Navigating the Changes to Danish Work Hour Registration Law LOV 89 in 2026

Denmark's work hour registration law LOV 89 has been reshaping how employers across the country track and document working time since it came into force following the landmark Court of Justice of the European Union ruling in the CCOO case, which obliged EU member states to ensure objective, reliable, and accessible systems for measuring daily working hours. For Polish workers employed on Danish construction sites, in logistics, or through staffing agencies, understanding exactly what LOV 89 demands in 2026 is not optional, it is a legal obligation that sits on both the employer's desk and, in many cases, the worker's own smartphone.

Why LOV 89 Matters More Than Ever in 2026

The Danish Working Environment Authority, known as Arbejdstilsynet, has been intensifying its oversight of working time records across all sectors. The law requires that every worker's daily hours are logged in a way that is accessible, tamper-proof, and retrievable for a defined retention period. This is not a bureaucratic formality. Employers who cannot produce complete records during an inspection face serious consequences, and those consequences have been getting harder to ignore. If you want a clear picture of what non-compliance can cost, the details on fines for missing time registration in Denmark 2026 are worth reading before you assume the risk is manageable.

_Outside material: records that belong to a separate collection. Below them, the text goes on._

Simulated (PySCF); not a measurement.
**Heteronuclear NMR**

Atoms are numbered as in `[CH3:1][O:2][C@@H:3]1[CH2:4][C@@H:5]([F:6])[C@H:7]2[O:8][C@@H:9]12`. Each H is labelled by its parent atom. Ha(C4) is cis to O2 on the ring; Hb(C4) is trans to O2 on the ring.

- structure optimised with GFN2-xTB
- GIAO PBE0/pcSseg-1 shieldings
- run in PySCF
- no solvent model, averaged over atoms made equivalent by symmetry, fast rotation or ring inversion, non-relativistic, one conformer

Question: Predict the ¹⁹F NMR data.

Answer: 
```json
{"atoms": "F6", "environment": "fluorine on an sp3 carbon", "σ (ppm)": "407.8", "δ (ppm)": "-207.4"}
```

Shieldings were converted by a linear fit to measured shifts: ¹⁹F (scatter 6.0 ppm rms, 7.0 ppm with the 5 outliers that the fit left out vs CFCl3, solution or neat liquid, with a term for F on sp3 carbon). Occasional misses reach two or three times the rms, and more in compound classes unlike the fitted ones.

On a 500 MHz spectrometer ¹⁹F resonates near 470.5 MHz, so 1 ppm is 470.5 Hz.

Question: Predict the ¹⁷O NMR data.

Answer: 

For Polish staffing agencies sending workers to Danish clients, the stakes are doubled. The agency is typically the formal employer, which means the registration obligation rests with the agency even when the worker is physically on a client's site. Getting this wrong can damage commercial relationships and trigger regulatory action on both sides of the border.

Step 1: Confirm Who Is Covered

LOV 89 applies to virtually all employees working in Denmark, regardless of their nationality or the country in which their employer is registered. This includes posted workers arriving from Poland under an A1 certificate. If you are a Polish worker or a Polish employer sending staff to Denmark, the posting arrangement does not exempt you from Danish working time registration rules. The EU Working Time Directive, which LOV 89 implements into Danish law, sets a floor of protection that applies across the single market. For a full picture of posting formalities, including RUT registration requirements, the guide on the A1 Certificate and RUT Registration for Polish Workers 2026 covers the parallel compliance steps you need to handle at the same time.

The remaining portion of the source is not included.